Let us have faith that right makes might, and in that faith, let us, to the end, dare to do our duty as we understand it.

"The Idea of Democracy" Reading # 586
by President Abraham Lincoln
in the hymnal Singing the Living Tradition

Reading

Our reading this morning comes from an interview with the journalist Bill Moyers.  He is well known to many of us, but I'd like to share a little bit of his background.  We know Moyers most famously for his career in broadcast journalism.  A little less well known is his earlier political career: he had worked as an aide to President Lyndon Johnson, and had served as Deputy Director of the Peace Corps for President Kennedy.  
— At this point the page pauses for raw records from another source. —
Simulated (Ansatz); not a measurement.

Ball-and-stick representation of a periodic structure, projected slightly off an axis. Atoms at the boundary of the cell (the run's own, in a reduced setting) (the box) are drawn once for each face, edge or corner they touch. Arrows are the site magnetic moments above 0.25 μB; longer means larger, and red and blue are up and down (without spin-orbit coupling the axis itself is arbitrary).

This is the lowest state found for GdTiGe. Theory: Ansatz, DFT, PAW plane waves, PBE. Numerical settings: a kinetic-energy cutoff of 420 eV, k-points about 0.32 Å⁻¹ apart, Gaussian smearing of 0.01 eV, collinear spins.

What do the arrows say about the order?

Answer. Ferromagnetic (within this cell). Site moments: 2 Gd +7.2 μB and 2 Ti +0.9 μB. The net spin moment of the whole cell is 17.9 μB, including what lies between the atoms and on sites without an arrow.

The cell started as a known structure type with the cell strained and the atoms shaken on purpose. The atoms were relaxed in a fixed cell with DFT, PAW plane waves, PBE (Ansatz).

New to me was the fact that Moyers, in addition, holds a Masters of Divinity degree, from Southwestern Baptist Theological Seminary.  He is an ordained Baptist minister. 

He's not the only one in his family with an interest in religion; I understand that Moyers' wife is an active Unitarian Universalist in the New York City area. 

All told, he has had deep and meaningful experiences in the fields of politics, religion, and journalism.  It is no doubt this eclectic combination that gives him the prophetic voice that many of us are familiar with.

In April of this year, Moyers gave an interview to the magazine The Christian Century, on the topic of democracy.  During this interview, he was asked the question, "Can you name a single issue that concerns you most these days?"  Here is his answer.  He responds:

Inequality. Nearly all the wealth created in America over the past 25 years was captured by the top 20 percent of households. Meanwhile, working families find it harder and harder to make ends meet. Young people without privilege and wealth struggle to get a footing. Seniors enjoy less and less security for a lifetime's labor. We are racially segregated in every meaningful sense except the letter of the law. And survivors of segregation and immigration toil for pennies on the dollar compared to those they serve.

None of this is the result of Adam Smith's "invisible hand" creating the greatest good for the greatest number. It's the result of invisible hands that write the checks to buy political protection for privilege. There's been a campaign to organize the world economy for the benefit of corporations. Whatever its benefits, political and corporate efforts to deregulate the international economy and promote globalization have been the most powerful force of political, economic, social and cultural destabilization the world has known since World War II.

The Nobel laureate Robert Solow is not a man given to extreme political statements. He characterizes what has been happening in
America as nothing less than elite plunder: [He calls it] "The redistribution of wealth in favor of the wealthy and of power in favor of the powerful."

This wasn't meant to be a country where the winner takes all. Read the Declaration of Independence, the preamble to the Constitution, the Gettysburg Address. We were going to be a society that maintained a healthy equilibrium in how power works—and for whom.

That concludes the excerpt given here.